Cultural Sensitivity and Appropriation in Babywearing
As babywearing continues to grow in popularity worldwide, it is essential to approach it with cultural sensitivity and deep respect. Carrying our babies close may be a universal human instinct, but the ways it is expressed — the designs, materials, and techniques — are deeply specific to each culture and often carry layers of meaning and identity that go far beyond practicality.
We cannot discuss cultural respect without acknowledging the profound and ongoing impacts of colonisation. Across the globe, colonising powers — including English, French, Spanish, Portuguese, Dutch, and others — imposed their own ideals, forcibly erasing or suppressing local ways of life. Beginning as early as the 15th and 16th centuries with European imperial expansion, this process intensified over the centuries and continues to shape the lives of many people today.

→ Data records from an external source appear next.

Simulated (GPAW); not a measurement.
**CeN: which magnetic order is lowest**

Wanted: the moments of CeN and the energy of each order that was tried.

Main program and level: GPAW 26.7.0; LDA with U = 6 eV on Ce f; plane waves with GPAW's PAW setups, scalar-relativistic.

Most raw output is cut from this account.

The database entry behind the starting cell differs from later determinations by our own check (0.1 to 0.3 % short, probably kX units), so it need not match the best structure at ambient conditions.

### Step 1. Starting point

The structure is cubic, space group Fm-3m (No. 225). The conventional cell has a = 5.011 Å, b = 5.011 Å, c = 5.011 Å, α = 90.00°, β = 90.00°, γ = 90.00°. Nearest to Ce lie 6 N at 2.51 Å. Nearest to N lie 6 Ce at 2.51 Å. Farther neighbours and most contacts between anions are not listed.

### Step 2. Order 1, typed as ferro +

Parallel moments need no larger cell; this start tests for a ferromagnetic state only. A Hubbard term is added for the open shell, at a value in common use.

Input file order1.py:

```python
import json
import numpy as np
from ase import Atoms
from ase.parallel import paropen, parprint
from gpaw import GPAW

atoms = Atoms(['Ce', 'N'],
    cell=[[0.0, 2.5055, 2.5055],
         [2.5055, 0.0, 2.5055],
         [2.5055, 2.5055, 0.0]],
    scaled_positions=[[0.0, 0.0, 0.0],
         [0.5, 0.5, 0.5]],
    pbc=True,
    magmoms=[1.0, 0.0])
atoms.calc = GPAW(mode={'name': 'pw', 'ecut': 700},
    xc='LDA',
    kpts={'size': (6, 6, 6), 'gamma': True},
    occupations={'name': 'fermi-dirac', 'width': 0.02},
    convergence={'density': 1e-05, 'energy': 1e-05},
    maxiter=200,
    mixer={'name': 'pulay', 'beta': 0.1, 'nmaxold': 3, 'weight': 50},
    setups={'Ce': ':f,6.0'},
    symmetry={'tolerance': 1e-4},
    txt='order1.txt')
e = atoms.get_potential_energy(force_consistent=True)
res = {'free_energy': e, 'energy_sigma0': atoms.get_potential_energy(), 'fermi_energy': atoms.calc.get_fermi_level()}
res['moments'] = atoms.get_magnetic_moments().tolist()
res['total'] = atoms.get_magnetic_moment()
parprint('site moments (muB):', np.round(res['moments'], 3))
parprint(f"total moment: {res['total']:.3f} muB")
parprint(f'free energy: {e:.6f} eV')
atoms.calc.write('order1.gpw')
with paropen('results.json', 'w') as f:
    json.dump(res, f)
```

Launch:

In many places, authorities and missionaries discouraged or outright banned traditional child-rearing methods, promoting prams, cribs, and so-called “civilised” parenting ideals modeled after Western norms. In Australia, Aboriginal families were removed from their lands, children were stolen (the Stolen Generations), and cultural practices — including wrapping babies in possum skin cloaks or carrying them in coolamons — were disrupted or lost. In North America, boarding schools and assimilation policies separated Indigenous children from their families and forbade cradleboards and traditional wraps. Across Africa, Asia, and the Pacific, colonisation undermined confidence in traditional methods and replaced them with Western childcare practices presented as “superior.”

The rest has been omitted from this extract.